The Northwest Power and Conservation Council's Fish and Wildlife Committee on Tuesday decided, in some corners begrudgingly, to give a long-running John Day River subbasin habitat project another chance to prove the work is improving the health of salmon and steelhead stocks.

The Oregon Department of Fish and Wildlife's Mainstem, Middle Fork, John Day Rivers Fish Habitat Enhancement project has been funded through the NPCC's fish and wildlife program since 1984.

But in making recommendations for fiscal years 2007-2009, the Council made 2008 and 2009 funding contingent on the completion of an "accomplishments report" as called for by the Independent Scientific Review Panel and a favorable review of that report.

The ISRP reviews for scientific merit projects proposed for program funding. The Bonneville Power Administration funds the program with revenues from power sales as mitigation for federal Columbia/Snake river hydro system impacts on fish and wildlife.

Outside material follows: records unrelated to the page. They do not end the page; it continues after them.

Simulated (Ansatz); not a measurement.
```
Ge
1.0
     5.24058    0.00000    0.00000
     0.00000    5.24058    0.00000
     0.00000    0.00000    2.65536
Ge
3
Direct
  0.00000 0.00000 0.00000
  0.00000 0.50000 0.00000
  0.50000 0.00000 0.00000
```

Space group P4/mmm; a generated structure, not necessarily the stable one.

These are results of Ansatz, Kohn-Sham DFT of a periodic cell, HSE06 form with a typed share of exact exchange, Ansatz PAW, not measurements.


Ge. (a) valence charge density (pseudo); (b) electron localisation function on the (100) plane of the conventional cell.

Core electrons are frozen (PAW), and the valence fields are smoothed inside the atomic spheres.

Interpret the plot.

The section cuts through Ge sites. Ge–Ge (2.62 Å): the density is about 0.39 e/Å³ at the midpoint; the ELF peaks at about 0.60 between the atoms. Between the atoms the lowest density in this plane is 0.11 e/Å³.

The latest of several ISRP reviews of the project concluded that it "does not meet scientific criteria."

"This recommendation ensued because of inadequate results reporting, apparent inadequate monitoring, and the lack of data collected in the past," the April 22 ISRP report said. "The latter two factors resulted, in part, from the lack of adequate financial support for monitoring in the John Day subbasin."

The ISRP acknowledged that the project sponsor was hampered in some respects. In making its funding recommendations the Council concluded that monitoring and evaluation "should be dealt with as a programmatic issue and effectiveness monitoring of individual habitat projects should be de-emphasized because it is expensive and has not produced acceptable results." With those components unfunded, answering ISRP questions is made more difficult.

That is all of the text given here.